Sterling falls against the euro for the first time since Wednesday as data out of the United Kingdom showed that the budget deficit widened and consumer confidence falls below expectations, indicating that the economy is still on shaky ground. The pound weakened against peers late in the week, but the currency was still able to gain at least .5 percent against all 16 major peers this month after Bank of England (BoE) Governor Mark Carney said that an appreciating currency could hurt the recovery.
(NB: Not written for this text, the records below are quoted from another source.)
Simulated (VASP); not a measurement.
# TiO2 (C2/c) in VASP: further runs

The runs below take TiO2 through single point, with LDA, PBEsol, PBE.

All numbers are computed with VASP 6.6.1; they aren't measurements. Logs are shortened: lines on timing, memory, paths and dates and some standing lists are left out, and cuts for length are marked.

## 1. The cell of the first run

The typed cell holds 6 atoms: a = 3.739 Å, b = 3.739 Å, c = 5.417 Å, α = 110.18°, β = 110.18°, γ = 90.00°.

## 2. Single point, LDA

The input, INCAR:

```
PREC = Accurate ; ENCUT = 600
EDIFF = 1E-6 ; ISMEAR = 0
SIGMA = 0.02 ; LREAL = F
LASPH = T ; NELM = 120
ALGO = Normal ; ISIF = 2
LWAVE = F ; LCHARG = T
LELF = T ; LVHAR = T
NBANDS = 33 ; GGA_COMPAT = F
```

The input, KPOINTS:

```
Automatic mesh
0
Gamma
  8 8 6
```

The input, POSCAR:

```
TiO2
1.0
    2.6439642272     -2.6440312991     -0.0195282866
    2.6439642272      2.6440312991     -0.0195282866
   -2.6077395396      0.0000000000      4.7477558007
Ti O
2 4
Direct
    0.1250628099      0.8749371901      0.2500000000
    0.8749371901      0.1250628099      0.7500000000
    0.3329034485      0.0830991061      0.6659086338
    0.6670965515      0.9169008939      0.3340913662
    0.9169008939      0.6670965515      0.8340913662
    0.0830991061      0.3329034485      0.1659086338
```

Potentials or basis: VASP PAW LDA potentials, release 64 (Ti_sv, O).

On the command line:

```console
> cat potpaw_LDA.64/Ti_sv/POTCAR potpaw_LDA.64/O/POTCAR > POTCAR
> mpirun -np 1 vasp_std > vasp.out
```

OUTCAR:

“We’re coming out of the recession with an already very wide deficit,” said Ian Stannard, head of European FX strategy at Morgan Stanley. Stannard sad that if the deficit continues to widen from current levels that the outcome will cause the Sterling to drag. According to the Office of National Statistics, the UK budget deficit widened out to £16.5 billion versus £15.6 billion the year earlier. As traders and analysts become bullish on the UK recovery, the consumer-sentiment index fell from negative 12 to negative 13. Forecasts were predicting a tick upwards to negative 11.
The EURGBP has been in decline since reaching an established supply zone on the daily chart near .8750, and price has been contained by a descending trend line. Price action found support at .8330, while additional support lies at .8300 and .8250. The upside is likely to be contained fundamentally as the UK data has overshadowed the eurozone data, but the pound is looking for a near-term pullback after gaining four percent over the last few months.
The 20 EMA contained further movement upwards at .8380, with the 50, 72, and 200 EMA creating a layered resistance before reaching the descending trend line.